The Advertiser’s Crash Course In Online Attribution
Published: Jan 21, 2014
Yieldify Partnerships VP Ollie Jones explores the current state of play in online attribution and forecasts the direction of the debate in 2015.
91% of marketers recognize the importance of attribution and 35% consider it critical to their plans.
But attribution is a persistent problem for online marketers. Which partner takes credit for the sale? How do you attribute value to a branding display banner that leads to a website visit, that leads to a product search on Google and an eventual purchase? Much is still based on a Last Click model and we still don’t really have a solid method of attributing money spent on branding or social.
Attribution models and tools are useful but they’re no magic wand.
Eric Eichmann, Chief Revenue Officer, Criteo
Yet being able to calculate ROI and accountability as accurately as possible is crucial not only in order to justify and optimise your online ad spend, but also to make sure your chosen partners feel properly motivated to drive value to their brand partners.

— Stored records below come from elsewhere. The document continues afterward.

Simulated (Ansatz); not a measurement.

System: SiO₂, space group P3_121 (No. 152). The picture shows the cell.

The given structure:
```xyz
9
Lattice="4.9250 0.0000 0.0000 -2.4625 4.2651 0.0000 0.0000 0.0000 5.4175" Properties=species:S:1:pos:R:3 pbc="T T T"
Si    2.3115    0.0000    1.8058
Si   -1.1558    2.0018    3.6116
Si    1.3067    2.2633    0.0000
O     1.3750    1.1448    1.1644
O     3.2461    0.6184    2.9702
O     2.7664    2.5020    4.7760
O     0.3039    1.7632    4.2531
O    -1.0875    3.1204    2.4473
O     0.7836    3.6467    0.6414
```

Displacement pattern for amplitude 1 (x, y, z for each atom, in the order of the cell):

Last Click works but the system is flawed
In an ideal world, you would be able to monitor user behaviour based upon on-site dwell time, time elapsed since coming through an affiliate partner and the order in which a user interacted with each affiliate or channel (search / social / display) in order to find out who should be allocated credit for what.
In reality, the industry leans on a ‘last click wins’ model. Its central flaw is that a partner can drive the traffic to the site in the first place, only to be overridden by a voucher code at the last hurdle. The model doesn’t give fair credit to the entire user journey. Pay Per Click wins out in a big way following Last Click because people search for a brand on their way to conversion. They do this because it is convenient rather than because it has actually had an influence on their intent to buy.
There are winners and losers here, but the biggest losers in Last Click are the advertisers themselves. If those driving the highest value leads do not receive an excellent ROI from their clients, they will lose the motivation to continue driving value.
Advertisers need to be more aware that Last Click has not been defined as an industry standard – it doesn’t have to stay this way and all signs suggest that the scales are tipping towards a more intelligent system of attribution.
Multi-touch attribution is the future
Rather than spotlight the last form of media the customer was exposed to, multi-touch attribution recognizes the importance of every interaction and opportunity to interface within the consumer’s journey from awareness to actual purchase.
Multi-touch attribution is widely expected to mature in 2015. The ideal model – whereby the credit for revenue driven is distributed across touchpoints – promises to provide fair and valuable allocation of credit. The systems necessary to crunch user interaction data in real time are only coming to fruition now.
The big players are driving this change – Google and AOL’s acquisition of Adometry and Convertro last year signalled to the market that it is only a matter of time until Last Click is replaced by this more dynamic and reactive model.
Disjointed buyer journeys complicate attribution
It is well known that the online buyer journeys is fragmented between channels. Right now, nobody knows how to track cross-device purchases without personally asking the consumer. Cross-channel journeys further muddy the water. There will be over half a million click-and-collect purchases made in 2015. Likewise users frequently use the high street as a showroom for online transactions – and websites as a webrooms to inform brick-and-mortar purchases.
These scenarios all raise further questions as to how sales can be properly attributed when the purchase path crosses between offline and online. Attribution therefore requires a strong omnichannel strategy as a platform where user behaviour can be properly tracked across all channels and devices.
Trust the teams behind new tech
Whether products initially drive traffic, bring users back to a site or encourage users not to leave in the first place, it is worth remembering that all these solutions are being built from the ground up by dedicated teams who are working with the intention of improving brands’ online user journeys.
Partners only stand to profit if the client does…in principle. They should only profit if they claim the sales or cross a threshold of clicks; it is the analyst’s job to establish whether these sales are truthfully assigned. But transparency should go both ways. If marketing managers are prepared to share insights that might serve to assist their partners in optimising their offering, that conversation stands to benefit both parties.